By IANS,
Washington: The ability of couples to bounce back from a row may depend on what both partners were like as infants.
Researchers at the University of Minnesota have been following a cohort of people since they were born in the mid-1970s.
When the subjects were about 20 years old, they visited the lab with their romantic partners for testing, the journal Psychological Science reports.
This included a conflict discussion when they were asked to talk about an issue they disagreed on, followed by a ‘cool-down’ period when the couples spent a few minutes talking about something they saw eye to eye about.
Jessica E. Salvatore, doctoral student at Minnesota, noticed some interesting things about the couples’ communication styles during ‘cool-down’ period, according to a University of Minnesota statement.
“As part of another project where we looked at how couples fight, I would often catch a few minutes of this cool-down period,” she says.

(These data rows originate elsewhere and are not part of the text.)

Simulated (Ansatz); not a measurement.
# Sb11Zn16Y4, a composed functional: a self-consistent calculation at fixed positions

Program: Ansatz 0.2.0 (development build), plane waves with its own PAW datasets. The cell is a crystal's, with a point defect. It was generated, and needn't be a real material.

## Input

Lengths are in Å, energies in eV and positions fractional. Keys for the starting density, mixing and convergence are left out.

Salvatore noticed that some couples had intense conflicts, but made a perfectly clean transition to chatting about something they agreed on. In other couples, one or both partners seemed “stuck” on the conflict discussion and couldn’t move on.
Salvatore and her team found that people who were more securely attached to their caregivers as infants were better at recovering from conflict 20 years later.
This means that if your caregiver is better at regulating your negative emotions as an infant, you tend to do a better job of regulating your own negative emotions in the moments following a conflict as an adult.